3. The claimants have sought payment of award of just compensation on account of 'loss of love and affection' and 'loss of consortium'. It is contended that no amounts were granted towards 'loss of love and affection' and only Rs. 40,000/- were granted as lumpsum to four claimants for 'loss of consortium'. Although it was not proven that the father was financially

dependent on the deceased, nevertheless would emotionally be an aggrieved party because of loss of his son. He along with other claimants would be entitled to and they are granted compensation towards 'loss of consortium' and 'loss of love and affection' @ 40,000/- and Rs. 50,000/- each, respectively, in terms of Magma General Insurance Co. Ltd. v. Nanu Ram Alias Chuhru Ram & Ors. 2018 SCC OnLine SC 1546. Since there are four claimants, the deduction towards 'personal expenses' shall be 1/4th, in terms of Sarla Verma and Ors. v. Delhi Transport Corporation and Anr. (2009) 6 SCC 121.

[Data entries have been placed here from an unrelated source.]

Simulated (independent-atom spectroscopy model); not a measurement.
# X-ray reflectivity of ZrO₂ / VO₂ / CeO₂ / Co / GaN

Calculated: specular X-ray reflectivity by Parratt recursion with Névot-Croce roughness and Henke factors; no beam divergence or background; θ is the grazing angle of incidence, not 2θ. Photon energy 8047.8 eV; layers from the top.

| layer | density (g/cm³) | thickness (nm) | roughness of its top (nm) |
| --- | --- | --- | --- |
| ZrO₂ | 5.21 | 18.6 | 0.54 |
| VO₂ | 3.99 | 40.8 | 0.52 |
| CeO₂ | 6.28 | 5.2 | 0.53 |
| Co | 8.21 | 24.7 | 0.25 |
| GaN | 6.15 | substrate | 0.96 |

4. Accordingly, the amount payable to the claimants is as under:

     S.No.                      Particulars                   Amount
     1.       Loss of Dependency                           Rs. 49,82,135/-
              [Rs. 3,16,326/- (annual income of the
              deceased) x 15 (multiplier) x 140/100
              (loss of future prospects) x 75/100 (1/4th
              deduction towards personal expenses)]
     2.       Loss of love and affection                   Rs. 2,00,000/-
              [Rs. 50,000/- x 4 (claimants)]
     3.       Loss of consortium                           Rs. 1,60,000/-
              [Rs. 40,000/- x 4 (claimants)]
                               TOTAL                       Rs. 53,42,135/-
                Less Rs. 48,52,000/- amount awarded        Rs. 4,90,135/-
                         by learned Tribunal

5. Let the aforesaid enhanced amount, alongwith interest @ 9% from the date of filing of the Claim Petition i.e. 18.09.2009 till its realization, be deposited before the learned Tribunal to be released to the beneficiary(ies) of the Award, in terms of the scheme of disbursement specified therein. The

father shall be paid only the non-pecuniary compensation of Rs. 90,000/- plus the interest thereon right away.

6. The appeals are disposed-off in the above terms. Excess amount, if any, be returned to the appellant.

7. Since the appellant/insurance company has succeeded in the appeal being MAC APP. 344/2018, the statutory amount, along with the interest accrued thereon, be returned to it.